Calling the historians among us.


Successful restorations of Golden Age designs are typically noted for the amount of tree removal, reclamation of green sizes/shapes, as well as fairway width. In the US, this predominantly has occurred on parkland style layouts, where decades of arboreal and vegetal growth worked in concert with an era of enthusiasm for increasingly narrow playing corridors, smaller greens, and intimacy between holes. 


The restoration of Oakland Hills South, for example, did not change the overarching style of the golf course. It was always, and remains, a parkland course, though the detailed expression of what that means changed dramatically.

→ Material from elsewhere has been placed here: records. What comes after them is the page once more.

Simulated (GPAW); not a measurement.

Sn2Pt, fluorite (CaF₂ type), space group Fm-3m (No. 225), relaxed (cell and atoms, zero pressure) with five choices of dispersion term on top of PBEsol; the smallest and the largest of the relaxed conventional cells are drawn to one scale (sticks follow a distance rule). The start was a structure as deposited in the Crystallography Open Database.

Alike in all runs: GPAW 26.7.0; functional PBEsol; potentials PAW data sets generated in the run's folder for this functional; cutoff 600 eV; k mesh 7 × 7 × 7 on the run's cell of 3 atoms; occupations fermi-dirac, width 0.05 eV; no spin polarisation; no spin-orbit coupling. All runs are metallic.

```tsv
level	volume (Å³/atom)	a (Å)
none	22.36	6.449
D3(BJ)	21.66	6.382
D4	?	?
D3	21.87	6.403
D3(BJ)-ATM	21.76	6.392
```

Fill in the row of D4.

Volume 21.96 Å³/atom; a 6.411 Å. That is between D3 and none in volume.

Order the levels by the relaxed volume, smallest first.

A different phenomenon occurred in the Western US, where Golden Age designs not immediately on the coastline were laid out among far more arid, dusty, oftentimes treeless and rugged terrain. Whether the land was an orchard or a canyon floor with occasional water running through it, these courses did not begin as parkland. They would've appeared more links like, regardless of their soil or the quality of their playing surfaces, because the edges of their turf ceded to dry scrubland and roughened dirt instead of forests or meadows.


Yet after WWII, and in the decades that followed, many of these designs, including Southern California's best examples like LACC North, Riviera, and Bel Air, underwent transformations that changed their original identities. They became parkland courses. Native flora was eliminated, and in exchange maintained rough and non-native vegetation was planted. Their ruggedness was domesticated until it was tamed like a garden, and the player experiencing wall to wall sod would have to look beyond the club's property lines to get a glimpse of the gnarled, baked out Los Angeles landscape through which these courses were initially routed.


What do you think were the primary contributing factors for the parkland-ization of Western US golf courses?


Were there significant improvements in irrigation technology, scalability, and cost?


Was it part of a broader post-WWII industrial and economic boom that carried with it an enthusiasm for overpowering and engineering nature?


How influential has Augusta been on this subject? Its first airing on live television was 1956, and since then, committee members of other clubs have had annual exposure to what might've represented in their minds how an American golf course should look.


What separates how remarkable the restorations of Cal Club, Bel-Air, or LACC with, say, Oakmont or Oakland Hills South, is that these California courses had to be restored not only to how their greens where shaped and sized, or how their bunkers appeared, but crucially how they were suited to their own natural environments. Their aesthetic identity had to be pulled away from the parkland style forced upon them in order to reconnect to their mediterranean climate of California.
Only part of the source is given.